TOKYO -- After the water chestnut soup and the eggplant pickles, after the salt-grilled sea pike and the chilled tuna sashimi, Sumiko Kobayashi presents the guests at her gourmet restaurant here with the pie`ce d' re'sistance: a generous helping of steaming white rice.
To an American palate, it's just plain rice, hardly different from any other bowl of rice anywhere in the world. But Kobayashi says diners at her Akita Han restaurant are so taken with the particular brand of plain white rice she serves that they constantly ask her where they can buy it. Sensing an opportunity, Kobayashi has started selling small bags of the brand -- a northern Japanese variety called "Akita Komachi" -- for $2.95 per pound, an astronomical price even by Japanese standards.
"The flavor of our rice almost always becomes a topic of conversation," Kobayashi said. It's easy to believe, because the quality of the rice being served is a standard topic around Japanese dining tables.
Like wine snobs debating the merits of the latest presumptuous little Beaujolais, rice buffs here -- a category that covers a large portion of the population -- have devised a specialized language to differentiate among products that are largely identical. One brand of white rice might be said to have "good body." Another might be criticized because it "lacks luster."
But if the Japanese consumer has such an educated tongue for rice, and if Japanese-grown rice really is best, as this country's agricultural unions all maintain, why are Japanese rice farmers so terrified of permitting any rice to be imported? Why aren't this country's rice growers willing to go head to head against rice from the rest of the world?
That question has been raised repeatedly in recent months during the heated running debate over Japan's current policy banning all rice imports. The rather ambiguous answer from the farm community reflects the changing role of rice in Japan's diet and culture.
"We have confidence in our rice," said Masatoshi Shibata, a farmer from the northern town of Omonogawa and the chairman of a national farm union. "We are confident that any rice coming in from California or South Asia will not be as tasty as ours.

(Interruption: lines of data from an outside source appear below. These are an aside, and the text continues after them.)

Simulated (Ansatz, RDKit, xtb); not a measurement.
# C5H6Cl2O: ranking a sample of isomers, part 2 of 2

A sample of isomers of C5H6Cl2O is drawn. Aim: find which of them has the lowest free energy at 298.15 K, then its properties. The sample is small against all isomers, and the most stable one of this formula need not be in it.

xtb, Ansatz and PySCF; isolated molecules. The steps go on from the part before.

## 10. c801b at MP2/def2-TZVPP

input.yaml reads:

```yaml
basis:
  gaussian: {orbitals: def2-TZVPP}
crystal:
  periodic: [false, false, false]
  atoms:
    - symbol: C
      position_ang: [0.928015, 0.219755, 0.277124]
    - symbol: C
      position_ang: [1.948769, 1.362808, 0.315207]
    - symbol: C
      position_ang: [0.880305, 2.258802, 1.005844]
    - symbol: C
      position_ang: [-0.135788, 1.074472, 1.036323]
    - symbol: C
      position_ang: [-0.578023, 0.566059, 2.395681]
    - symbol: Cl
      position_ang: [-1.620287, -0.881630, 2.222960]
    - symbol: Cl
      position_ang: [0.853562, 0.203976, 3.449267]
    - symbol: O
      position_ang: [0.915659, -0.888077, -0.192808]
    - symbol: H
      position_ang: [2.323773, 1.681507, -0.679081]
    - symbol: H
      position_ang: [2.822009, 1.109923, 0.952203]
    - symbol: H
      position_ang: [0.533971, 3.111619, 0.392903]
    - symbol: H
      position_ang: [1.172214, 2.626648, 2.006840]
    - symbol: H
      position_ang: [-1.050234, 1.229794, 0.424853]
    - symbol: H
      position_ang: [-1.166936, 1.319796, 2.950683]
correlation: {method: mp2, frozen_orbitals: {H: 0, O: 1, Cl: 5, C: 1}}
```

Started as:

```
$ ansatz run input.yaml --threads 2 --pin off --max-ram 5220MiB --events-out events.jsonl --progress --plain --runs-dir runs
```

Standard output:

"But imported rice will be cheaper, and there are people today who will buy on the basis of price, not quality. If we open our market, we could lose those price buyers to the importers. Japanese agriculture cannot stand to lose any buyers at this point."
The 30-year-old Shibata, who farms a plot worked by his family for at least three centuries, is unusual in that farming is his full-time job -- a description that applies to only 5 percent of Japanese farmers today. In addition, his 10-acre plot is four times as big as the average Japanese farm.
But Shibata is a typical Japanese farmer in his conviction that high-quality Japanese-grown rice is clearly different from other varieties of white rice. When Shibata was given a blind taste test recently, he passed it with ease, differentiating between a top-of-the-line Japanese rice and a blend of ordinary, low-cost brands.
Passing the Taste Test There are at least three dozen brands of plain white rice on the market here. Names range from the prosaic -- "Everyday Rice," "Agriculture Ministry No. 22" -- to the poetic -- "Shining Peak," "Woven Bamboo," "The Glistening Moon," "Blue Sky Over Japan."
Many Japanese say they can tell the difference among these brands. Serious rice aficionados even say they can distinguish between a bowl of, say, Sasanishiki brand rice grown in Akita province and the same brand grown in Sendai province, a feat roughly equivalent to distinguishing between Florida and California orange juice in a blind taste test.
Prices among brands differ only slightly, because tight government controls limit the power of growers, distributors and retailers to rely on market price mechanisms.
With the latest round of world trade talks coming to a close, and with world pressure on Japan to open its markets to foreign rice, the Japanese have been showing more interest in imported rice. Several clubs and magazines have held blind taste tests to see whether Japanese consumers really can spot a bowl of rice from California.
Judging from recent tests in Osaka and Tokyo, they can. On taste tests pitting California white rice against various Japanese brands, the California product generally scores below the more popular Japanese rices. It's not that Japanese consumers find California rice detestable, but they seem to believe it's not quite as good as the best home-grown stuff.
Rice has been the staple food here since about the time of Christ, when settlers in the Yamato plain around present-day Kyoto learned rice paddy culture from Chinese visitors.
Today, virtually every Japanese home has a denkigama, an automatic rice cooker that keeps the food warm and moist all day. About 95 percent of Japanese households make rice every day, according to the national government, and most people eat it at least once per day.
Millions of factory hands and schoolchildren leave home each morning with lunch boxes containing the ubiquitous hinomaru, or "Rising Sun" lunch, a red pickled plum centered on a field of white rice, recalling the red sun on a white background in Japan's national flag.
In addition to the staple meal, rice is used here to make crackers, cookies, candy, sushi and of course sake, the deceptively powerful rice wine that is drunk in tiny cups but packs a big punch. The MOSBurger fast-food chain is doing strong business with its "riceburger," a small meat patty fried between two layers of rice. On almost every corner you can buy an onigiri, a snowball-like handful of rice with spicy pickles, seaweed or fish in the middle.
Consumption Dropping Still, total rice consumption has been dropping steadily for decades as the Japanese diet grows more Western. In the past 30 years, rice consumption has gone from 253 pounds per capita to 156 pounds. Since 1987, in a historic turnabout, meat and dairy consumption has exceeded rice.
Like everything else about the rice market, those statistics receive different interpretations from people on different sides of the rice importation question. Shibata, the young farmer, worries that "as rice becomes less important, people will be more likely to buy the cheapest, so they would take imports if they could."
But Sumiko Kobayashi views things very differently. "As people buy less rice, they're going to buy the highest quality every time," Kobayashi said. "That's why our restaurant is popular. My customers, they wouldn't even think about eating California rice."